Has he said recently (in the past several weeks or days) when you have spoken to him that?
he cant help his self from flirting and he really didnt think it was that bad
Has he yet to come to an understanding of your hurt and pain.?
When the feeling of it "comes back" do you notice certain triggers? My wife's trigger was the "time of year" when it happened (around Thanksgiving). It could be a piece of clothing he was wearing when you found out...it could be the physical phone...any receipt laying around, etc. Notice and understand these triggers so you can deal with this easier. No, its not going to be easy for awhile. Only when your husband seeks your understanding through active listening will he begin to change.
There is no rationalization to the want to have other people of the opposite sex make a person feel "special with butterflies" again like when first dating. Does it make a person feel good...SURE IT DOES. But it can only damage a relationship whether male or female if the road of desire and deceipt is followed. Like I said, no matter whether a person is male of female (I am combating this in my marriage with a wife who is going through a mid-life crisis/transition...see my communication post -
http://www.secretsofmarriedmen.com/phpBB2/viewtopic.php?t=360) what they seek will not last and is very damaging to the marriage. The uplifting of the marriage and trying to make the marriage "butterflyish" should be paramount not seeking it from outside the marriage. It takes a consistent effort of love and actions for the person that is causing the break of trust to show the issues are in the past and will not happen again. If you dont feel the actions are consistent, then the mending cannot commence.

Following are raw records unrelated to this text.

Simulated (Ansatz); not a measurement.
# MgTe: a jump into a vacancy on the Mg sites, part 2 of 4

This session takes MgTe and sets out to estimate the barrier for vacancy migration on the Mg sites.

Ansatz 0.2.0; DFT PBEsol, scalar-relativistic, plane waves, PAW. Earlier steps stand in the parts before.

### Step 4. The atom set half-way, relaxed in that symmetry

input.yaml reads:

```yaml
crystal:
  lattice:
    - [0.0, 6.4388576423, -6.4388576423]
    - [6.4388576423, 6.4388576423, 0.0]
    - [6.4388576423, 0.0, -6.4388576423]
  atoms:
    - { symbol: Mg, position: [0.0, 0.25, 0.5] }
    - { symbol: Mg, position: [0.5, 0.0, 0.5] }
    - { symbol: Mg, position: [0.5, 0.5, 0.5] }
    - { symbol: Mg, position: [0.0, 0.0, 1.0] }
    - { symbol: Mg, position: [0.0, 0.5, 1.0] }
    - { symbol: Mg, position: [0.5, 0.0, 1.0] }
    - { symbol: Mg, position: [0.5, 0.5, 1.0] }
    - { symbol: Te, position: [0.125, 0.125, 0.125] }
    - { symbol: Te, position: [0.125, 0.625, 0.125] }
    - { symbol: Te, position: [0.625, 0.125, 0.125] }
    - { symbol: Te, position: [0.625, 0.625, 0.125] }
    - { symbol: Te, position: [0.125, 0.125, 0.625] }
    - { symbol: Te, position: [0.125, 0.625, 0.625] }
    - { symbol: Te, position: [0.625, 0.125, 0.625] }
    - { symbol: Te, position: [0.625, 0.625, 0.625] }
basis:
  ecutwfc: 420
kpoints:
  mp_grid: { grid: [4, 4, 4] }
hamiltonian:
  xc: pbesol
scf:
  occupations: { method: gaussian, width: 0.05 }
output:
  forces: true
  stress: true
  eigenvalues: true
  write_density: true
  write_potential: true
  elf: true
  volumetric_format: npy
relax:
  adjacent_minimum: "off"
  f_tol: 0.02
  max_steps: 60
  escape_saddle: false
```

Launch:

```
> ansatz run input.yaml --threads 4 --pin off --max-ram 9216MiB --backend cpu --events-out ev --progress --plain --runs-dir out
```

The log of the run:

Like BushBabie said, there will be alot of arguing and certainly anger but he has to understand. Try to keep your cool and intelligently discuss your disappointments and difficulties in restoring unity. Whatever your faith and religious beliefs are, lean on them. I have and its made a big difference in my life to understand my wife and to serve her (and take that as easy as recognizing her needs...glass of diet coke, cup of soup, backrub, making sure her car is filled with fuel, bringing dinner to her work).
Ultimately your husband needs to understand your hurt that he disrepected the marriage. Until he does and puts himself in your shoes and realizes what it would be like, all he will do is rationalize his behavior. I dont know what else can persuade him if he has downplayed marriage counseling, religious guidance, books like Dr. Haltzman's...most people that I have heard of when they are troubled, are seeking the help by themselves. It is only on imminent disaster that the other person in the marriage will finally see it takes both husband and wife to make it all work. Good luck, and God Bless you both.